The snow kept coming sideways and we talked about cutting our day’s drive short. We had planned to go as far as Fort Benton where a friendly RV park always awaited us, but Fort Benton was down a big hill along the banks of the Missouri, and we had seen pictures of how the town had fared in the September snowfall a week earlier. Did we want to be trapped in this valley town with snow covering the steep roads in and out of town? For that matter, could we even make it that far if we wanted to?

We had to get off the road or end up in a lonely prairie ditch. But where to go in Great Falls?

I remembered a Wal-Mart across from the town’s famous smelter and refinery, and that’s where we pulled in.

Wal-Mart Customer Service told us we were welcome to stay for three days. They had all the groceries we might need, a water supply, and a relatively safe place for us to stay. Three other rigs were already parked there and would remain there until after we left.

Wal-Mart even had Wi-Fi but it didn’t reach out to the parking lot.

Generally I prefer to be in an RV park or a place like Exit 16’s park, since public parking lots can be a bit risky if you’re camping overnight alone, but we had no choice by this time and were thankful for the relatively safe haven as the snow began to cover us up.

It would have been foolish to continue traveling, as the many accidents that day proved.

However, we were quite frozen in this place with -17degrees Celcius, feels like -23 (1 degree Fahrenheit, feels like -9F). In the morning, the windows had about a quarter of an inch of frost on them (on the INSIDE!), and the holding tank was frozen at the outlet, as we found out when we tried the next sani-dump we came to. We also tried to add water to our potable water tank – to no avail. The pipes leading to the tank were frozen.

We had a furnace, but running it all night might run our battery down and as luck would have it, the trailer battery was very low in the morning. The Captain ran the Honda generator and brought it back up. Everything was a struggle, and we were getting worn down.
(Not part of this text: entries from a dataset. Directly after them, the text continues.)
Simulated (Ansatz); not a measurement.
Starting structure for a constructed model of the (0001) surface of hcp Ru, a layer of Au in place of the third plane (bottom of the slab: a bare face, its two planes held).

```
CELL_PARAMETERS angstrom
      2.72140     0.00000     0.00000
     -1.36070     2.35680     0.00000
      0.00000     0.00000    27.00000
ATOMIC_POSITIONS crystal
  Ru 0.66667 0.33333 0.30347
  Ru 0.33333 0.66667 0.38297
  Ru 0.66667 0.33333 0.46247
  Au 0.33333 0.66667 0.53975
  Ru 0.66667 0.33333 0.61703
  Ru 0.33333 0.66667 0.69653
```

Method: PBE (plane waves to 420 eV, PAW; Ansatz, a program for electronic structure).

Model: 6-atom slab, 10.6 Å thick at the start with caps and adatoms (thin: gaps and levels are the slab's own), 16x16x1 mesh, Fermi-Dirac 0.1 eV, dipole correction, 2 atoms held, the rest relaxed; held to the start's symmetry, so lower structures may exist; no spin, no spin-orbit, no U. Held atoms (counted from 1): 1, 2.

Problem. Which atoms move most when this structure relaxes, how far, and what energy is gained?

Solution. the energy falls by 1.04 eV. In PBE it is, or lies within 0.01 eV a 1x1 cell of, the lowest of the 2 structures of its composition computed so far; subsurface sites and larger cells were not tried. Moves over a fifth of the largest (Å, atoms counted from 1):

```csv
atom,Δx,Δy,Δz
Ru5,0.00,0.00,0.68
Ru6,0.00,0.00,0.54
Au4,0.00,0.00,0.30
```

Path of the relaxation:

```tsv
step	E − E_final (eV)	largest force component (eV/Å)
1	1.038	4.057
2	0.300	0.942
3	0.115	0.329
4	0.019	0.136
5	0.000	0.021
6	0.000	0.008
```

The second night, some drug-crazed kids did a kick boxing display near our rig on the parking lot (yes, in that very cold temperature)! The driver even kicked the lid of his own car’s trunk. (The Captain said, IF it’s even their own car.) Then they tore out of the parking lot at 90 miles an hour.

After two nights there, if we continued north and then east as we had planned, we would be driving into more blizzard and heavy fog in extremely cold temperatures. We were only one long day’s drive from our destination, but there didn’t seem to be any point in going on, even if we could have done that safely. But could we safely go back?